Embulk multiple filtering
Embulk is an open-source bulk data loader that helps data transfer between various databases, storages, file formats, and cloud services. We have used embulk extensively in combination with airflow (but all alternative scheduling workflows software is fine like rundeck) to transfer various data sources to our enterprise datalake with great success.
Embulk has a bunch of advantages that make us select it for bulk data loading and specifically we liked:
- Parallel & distributed execution to deal with big data sets
- Transaction control to guarantee All-or-Nothing
Two really important positive aspects that we have not fully appreciated are the following:
- Rich, open-source ready to use plugins for nearly all use cases.

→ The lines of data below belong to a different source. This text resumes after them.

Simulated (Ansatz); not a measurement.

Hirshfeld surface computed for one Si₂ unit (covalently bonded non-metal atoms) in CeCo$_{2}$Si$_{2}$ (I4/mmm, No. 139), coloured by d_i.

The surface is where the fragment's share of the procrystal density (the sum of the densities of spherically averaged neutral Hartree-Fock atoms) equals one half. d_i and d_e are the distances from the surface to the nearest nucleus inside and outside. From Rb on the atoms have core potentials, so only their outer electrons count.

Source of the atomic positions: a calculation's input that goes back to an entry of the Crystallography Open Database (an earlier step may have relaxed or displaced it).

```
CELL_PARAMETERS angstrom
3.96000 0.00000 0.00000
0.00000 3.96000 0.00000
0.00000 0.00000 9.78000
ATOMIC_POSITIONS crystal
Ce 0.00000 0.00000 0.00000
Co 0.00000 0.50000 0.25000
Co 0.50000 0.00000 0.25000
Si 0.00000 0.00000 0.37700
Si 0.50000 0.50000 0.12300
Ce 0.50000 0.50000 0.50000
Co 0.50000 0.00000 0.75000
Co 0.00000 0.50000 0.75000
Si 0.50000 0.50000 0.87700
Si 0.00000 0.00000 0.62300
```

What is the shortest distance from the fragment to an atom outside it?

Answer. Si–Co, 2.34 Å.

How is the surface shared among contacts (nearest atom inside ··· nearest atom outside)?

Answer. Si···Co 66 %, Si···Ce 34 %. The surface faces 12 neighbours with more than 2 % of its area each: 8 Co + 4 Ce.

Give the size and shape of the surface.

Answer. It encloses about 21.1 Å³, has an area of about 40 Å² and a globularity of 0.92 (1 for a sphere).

- Ability to create easily new plugins or extend the functionality of existing ones.
I think it’s hard to understand and appreciate the full potential of using embulk as a data loading tool since there are not plenty complicated examples that solve real-world problems. Even embulk has only one “recipe” as it calls it in the official documentation showcasing how to transfer csv data to Elastic Search.
Let’s examine a different example that will use a bunch of embulk plugins. So let’s move grahite csv stats from API to Parquet files that can be exposed as external redshift tables for our datalake.
The plugins that we will use are:
- input: http
- parser: csv
- filter: split_column
- filter: column
- output: parquet
Before starting defining the embulk yml file that will load the data we have first to see an example of a graphite response and the desired created table in Redshift:
We get the input data as csv data.
“summarize(stats.timers.system.metrics.LoginPage.ClientSide.AU.chrome.desktop.TTFB.count, “”4h””, “”*””)”,2020–05–10 08:00:00,162.0
“summarize(stats.timers.system.metrics.LoginPage.ClientSide.AU.chrome.desktop.TTFB.count, “”4h””, “”*””)”,2020–05–10 12:00:00,154.0
“summarize(stats.timers.system.metrics.RegistrationPage.ClientSide.GR.chrome.mobile.TTFB.count_75, “”4h””, “”*””)”,2020–05–10 08:00:00,11.708333333333336
“summarize(stats.timers.system.metrics.RegistrationPage.ClientSide.GR.chrome.mobile.TTFB.count_75, “”4h””, “”*””)”,2020–05–10 12:00:00,13.725
“summarize(stats.timers.system.metrics.SearchUI.ClientSide.US.firefox.desktop.domContentLoaded.count_90, “”4h””, “”*””)”,2020–05–10 08:00:00,11.833333333333336
“summarize(stats.timers.system.metrics.SearchUI.ClientSide.US.firefox.desktop.domContentLoaded.count_90, “”4h””, “”*””)”,2020–05–10 12:00:00,13.725
and we want to save in a target table like following:
Page, Country, browser, device, metric, stats, date, value
LoginPage, AU, chrome, desktop, TTFB, count, 2020–05–10 08:00:00, 162.0
LoginPage, AU, chrome, desktop, TTFB, count, 2020–05–10 12:00:00, 154.0
RegistrationPage, GR, chrome, mobile, TTFB, count_75, 2020–05–10 08:00:00, 11.708333333333336
RegistrationPage, GR, chrome, mobile, TTFB, count_75, 2020–05–10 12:00:00, 13.725
SearchUI, US, firefox, desktop, domContentLoaded,count_90, 2020–05–10 08:00:00, 11.833333333333336
SearchUI, US, firefox, desktop, domContentLoaded,count_90, 2020–05–10 12:00:00, 13.725
1st Version:
Let’s first consume the input csv files and create the parquet files with minimum effort:
in:
type: http
url: http://graphite.com/render/?from={{env.from_date}}&until={{env.to_date}}&target=summarize(stats.timers.system.metrics.*.ClientSide.*.*.*.*.*%2C%224h%22%2C%22avg%22)&format=csv
method: GET
params:
request_body:
request_interval: 0
retry_interval: 10000
basic_auth:
parser:
type: csv
stop_on_invalid_record: true
columns:
— {name: target, type: string}
— {name: stattime, type: string}
— {name: stats, type: double}out:
type: parquet
path_prefix: s3a://bucket/keys
overwrite: true
addUTF8: true
extra_configurations:
fs.s3a.access.key: ‘your_access_key’
fs.s3a.secret.key: ‘your_secret_access_key’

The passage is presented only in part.